My (Required) Letter to the President

Dearest  Mr. Aquino,

As a legitimate citizen of this country and as a student of Sir. Benj  Barretto, there are six things I know to be true:

(i). Good governance is a product of the power of the people relayed to sovereign authority for the public good or value.

Long story short, we are called to be public servants. Because we are in need of a clean and good government to lead us into a better nation, the people of the Philippines have decided to transform their rights into specific people of the government in hopes that these people will share the burden of the responsibility in doing good governance. That means you and your minions, Mr. President. We are counting on YOU. A good governance composes of several things: an effective and efficient leadership towards the alleviation of poverty, which is the problem of the Philippines. It contains transparency and accountability of leaders towards transferability and sustainability of the government. Now I’m not saying that you’re not exactly doing it but there are several names in the government in power that are known to abuse their power and be corrupt to the point that they are not practicing good governance anymore. A good government heavily relies on its leaders and that is something we are lacking: good and responsible leaders who are indeed for the cause of the public good instead of merely themselves. There is a strong need to implement this point across all borders of the government and remove those corrupt officials to be replaced by those who work for the people. Remember that we were the givers of your power. Use it appropriately. Don’t be afraid to do what you’re tasked to do, even if it means discharging some people along the way.

(ii). The state is a parent or guardian of the country.

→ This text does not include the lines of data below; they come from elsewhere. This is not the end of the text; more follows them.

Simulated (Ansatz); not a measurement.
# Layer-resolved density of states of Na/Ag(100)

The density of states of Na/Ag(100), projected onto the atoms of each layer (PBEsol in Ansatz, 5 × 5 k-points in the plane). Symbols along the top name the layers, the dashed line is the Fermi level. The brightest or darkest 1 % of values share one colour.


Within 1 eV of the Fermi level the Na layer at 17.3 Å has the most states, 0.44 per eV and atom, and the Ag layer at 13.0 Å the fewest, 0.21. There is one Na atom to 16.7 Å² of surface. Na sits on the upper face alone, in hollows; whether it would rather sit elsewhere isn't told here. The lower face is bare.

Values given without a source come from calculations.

This means you have to watch out for us as if we were your own children. Like any good parent who just wants what’s best for their children, you must do the same. This means that we, the public and the citizens of this country, are your top priorities. Not your undercover line of work, your career, your reputation, and certainly not the numbers of your income. Your main concern and responsibility is the people. Make sure your children are doing good, are happy, and are moving towards bright futures. At the same time, favoritism is not a good trait. A parent loves all his or her kids the same and this means that you cannot just focus on bettering the lives of only a few parts of the country and forgetting the rest. Reach out to everybody. Coordinate. Get personal. Maybe if you get to know the people you are actually serving instead of working up there on your pedestal, it’ll give you more passion and drive to better serve your people more quickly and efficiently. Be effective. And do not waste the hopefully ample amount of time given.

(iii). There are three fundamental powers of the state: where does it all go?

Given the rights of police power, power of taxation, and power of eminent domain, are they being used justly? In previous years, our taxes were raised but we didn’t know where they were going. Actually, in the end we found out they were being shoved into the pockets of corrupt officials. Let me remind you that you are the head of the state. No matter what you do (as long as it is just and righteous), your people will be behind you in support. Your powers—do not abuse, do not take them for granted, and do it for the people. Let it be for the good that resources are not wasted, social justice is achieved, and decision-making is righteous. Always for the people. Make sure your other minions pertain to that as well.

(iv). Politics are messy, complex, and unsightly.

For some reason, when it comes to Filipino politics everybody’s hands get dirty. Personal connections influence political reputations (your parents, in your case), popularity is more important than excellence to earn substantial votes, there is a high present tolerance for mediocrity, and then there’s the idea of utang ng loob, hiya, and pakikisama behind the scenes. Otherwise known as self-absorbed to please the wrong people just to stay in power, position, and good name. This is wrong. Politics are to be used for the good of the majority of the people. Being in politics is not about yourself. You are in control because you have a vision of a better Philippines and you want to make sure you earn the chance to try to make it come true. Do not say things to the public and turn you back and do something else or back down from your words. Be strong, Mr. President. The country needs you to be.

(v).  The government consists of three branches: the executive, legislative, and judiciary. Are they staying true to their tasks?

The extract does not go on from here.